“Not to engage in the pursuit of ideas is to live like ants instead of like men.”
--Mortimer Adler
--Mortimer Adler
Occasionally, I get lost down there, wandering between mountains of my own kind of dark. It feels like being an ant, lumbering over clumps of earth that are small to other people but monumental to me. Sometimes there isn’t earth at all—just the significant size difference between me and the rest of the world.
Lately, I’ve squirmed beneath both earth and smallness. My legs scrabble over pebble and shale and the walls are stacked so high around me that it feels like perpetual night. I find myself wandering in looping tunnels. I keep digging though, stopping now and then to ask myself if I am just getting in deeper or pulling free of the mire.
Yesterday, I broke ground.
While waiting to pick my kids up from school, I looked up. Mounds of dingy clouds mottled the sky but for one shining moment, a patch of blue surfaced. It felt like God peeled back the sky just for me. It reminded me that all storms pass, even the really long ones. Within seconds, the clouds won out and draped back over the blue.

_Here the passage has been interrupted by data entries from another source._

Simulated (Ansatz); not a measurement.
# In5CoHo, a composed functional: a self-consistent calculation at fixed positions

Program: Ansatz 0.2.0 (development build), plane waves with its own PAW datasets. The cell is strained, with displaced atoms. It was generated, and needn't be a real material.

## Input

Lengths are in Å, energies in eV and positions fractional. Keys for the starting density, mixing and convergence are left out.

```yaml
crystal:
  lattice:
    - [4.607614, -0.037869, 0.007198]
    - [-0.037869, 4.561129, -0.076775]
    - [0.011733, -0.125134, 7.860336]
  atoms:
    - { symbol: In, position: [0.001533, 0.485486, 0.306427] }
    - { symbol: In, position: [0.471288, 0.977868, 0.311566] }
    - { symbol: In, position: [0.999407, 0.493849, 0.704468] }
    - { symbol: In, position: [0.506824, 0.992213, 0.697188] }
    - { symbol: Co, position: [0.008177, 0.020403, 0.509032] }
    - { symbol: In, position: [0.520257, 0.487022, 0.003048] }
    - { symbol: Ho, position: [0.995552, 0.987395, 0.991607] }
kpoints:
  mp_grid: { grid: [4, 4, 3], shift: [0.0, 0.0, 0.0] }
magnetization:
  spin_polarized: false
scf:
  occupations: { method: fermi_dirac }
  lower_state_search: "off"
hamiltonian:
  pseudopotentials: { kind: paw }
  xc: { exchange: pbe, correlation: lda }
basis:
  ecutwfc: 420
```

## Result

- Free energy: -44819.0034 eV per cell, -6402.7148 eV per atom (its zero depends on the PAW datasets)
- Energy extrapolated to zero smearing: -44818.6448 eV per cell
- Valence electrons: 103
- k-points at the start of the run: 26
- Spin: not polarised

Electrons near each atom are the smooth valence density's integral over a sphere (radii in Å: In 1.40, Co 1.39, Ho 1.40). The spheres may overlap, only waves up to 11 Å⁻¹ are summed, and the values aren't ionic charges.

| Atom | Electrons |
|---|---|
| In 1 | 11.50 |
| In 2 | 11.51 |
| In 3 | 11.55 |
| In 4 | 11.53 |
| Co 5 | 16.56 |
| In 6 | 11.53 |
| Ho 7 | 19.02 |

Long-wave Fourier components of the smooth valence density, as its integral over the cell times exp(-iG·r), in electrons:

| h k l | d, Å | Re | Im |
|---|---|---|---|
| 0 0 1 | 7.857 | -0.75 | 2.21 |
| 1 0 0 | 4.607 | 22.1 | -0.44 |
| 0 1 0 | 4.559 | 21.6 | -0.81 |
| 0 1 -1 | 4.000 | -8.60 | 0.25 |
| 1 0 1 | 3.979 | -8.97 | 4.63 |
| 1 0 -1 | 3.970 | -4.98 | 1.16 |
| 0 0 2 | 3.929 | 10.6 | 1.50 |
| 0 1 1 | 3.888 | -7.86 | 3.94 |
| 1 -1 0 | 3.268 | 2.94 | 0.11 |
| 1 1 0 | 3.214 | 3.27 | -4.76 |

That small blue space carried me through the rest of the day. It makes me wonder, what if I hadn’t looked up? What if I kept my head down and missed that slice of grace? Would God have offered another one? While I suspect He would, I’m still glad I didn’t miss it.
Today, the sky is more blue than gray. Today the sun is abundant and joyous—available to see no matter where I look. But I think yesterday’s glimpse is a pearl more precious than any glittering diamond.
Muted, soft, and hard-won.
Until next time,
L.T.
P.S. How do you get out of the dumps?